Defense Secretary Lloyd Austin told lawmakers on Thursday a debt default could have a “substantial risk” to the U.S.’ global reputation and present an opportunity for China to exploit the situation.

“Well, certainly, it would impact our reputation worldwide. We are known for being very dependable, paying our bills on time and a source of stability globally,” Austin said during a Senate Appropriations Defense Subcommittee (SAC-D) hearing. “There’s just a number of things that we’re working with allies and partners on that would come into question as to whether or not we’d be able to execute programs.”

Secretary of Defense Lloyd J. Austin III, Michael J. McCord, Under Secretary of Defense (Comptroller) and Chairman of the Joint Chiefs of Staff Gen. Mark Milley provide testimony at a Senate Appropriations Subcommittee on Defense hearing on the fiscal 2024 budget request for the Department of Defense, Dirksen Senate Office Building in Washington, D.C., May 11, 2023. (DoD photo by Chad J. McNeeley)

Austin also specifically cited an inability to effectively pay troops and civilians at the Pentagon if the U.S. were to default on its debt.

“What it would mean realistically for us is we won’t, in some cases, be able to pay our troops with any degree of predictability. And that predictability is really, really important for us. But this would have a real impact on the pockets of our troops and our civilians,” Austin said. “We won’t be able to pay people like we should. And I think that’s something that China and everybody else can exploit.”

The Pentagon’s perspective on the default impact arrives as negotiations to address the debt ceiling are ongoing, with Treasury Secretary Janet Yellen previously projecting the U.S. could reach that mark as early as June 1.

“Of course, all bets are off if we don’t reach a bipartisan agreement on the debt soon. We have got to deal with the debt in a responsible and common sense way. I am hopeful that bipartisan talks can get going in earnest and that cooler heads will prevail before we come to a default,” Sen. Jon Tester (D-Mont.), the SAC-D chair, said during Thursday’s hearing. “The risk of a government default is real. The risk of a government shutdown is real. The risk of a long-term CR is real. None of which are good, by the way.”

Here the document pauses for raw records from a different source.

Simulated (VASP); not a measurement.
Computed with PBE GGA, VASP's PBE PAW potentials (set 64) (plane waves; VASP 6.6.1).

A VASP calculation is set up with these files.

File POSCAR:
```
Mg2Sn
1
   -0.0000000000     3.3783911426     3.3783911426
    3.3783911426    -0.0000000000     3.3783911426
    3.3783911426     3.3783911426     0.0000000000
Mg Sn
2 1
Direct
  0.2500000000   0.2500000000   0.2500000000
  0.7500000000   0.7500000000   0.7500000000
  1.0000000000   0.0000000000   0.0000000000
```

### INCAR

Sen. Jack Reed (D-R.I.), who also chairs the Senate Armed Services Committee, asked Austin on Thursday about his perspective on how competition with China would factor into a potential debt default scenario.

‘Given the disposition of China, they would like to exploit every opportunity. And this would present them a huge opportunity to provide disinformation to American citizens to confuse them and also, in the world community as you point out, to suddenly and miraculously look like the stable adult in the room,” Reed said. “This could be one of the greatest strategic errors vis-à-vis China in history.”

Austin responded that Reed’s characterization is “an accurate statement.”

The House in late April narrowly passed a Republican proposal to raise the debt limit by $1.5 trillion, while the bill contains a provision to roll back government spending to FY ‘22 levels.

The bill does not explicitly exempt defense from potential reductions to meet that spending cap, while Republican leaders have previously downplayed the potential for billions of dollars in defense spending cuts as part of such a plan (Defense Daily, Jan. 10).

“There are some who advocate for keeping all government spending at fiscal year ‘22 levels. In light of China’s continued military aggression, that sounds plain irresponsible to me. But a majority in the other chamber proposes that,” Tester said on Thursday.

The House Armed Services has also postponed its consideration of the fiscal year 2024 National Defense Authorization Act (NDAA), with lawmakers citing the ongoing debt limit debate as the reason for the delay (Defense Daily, May 10).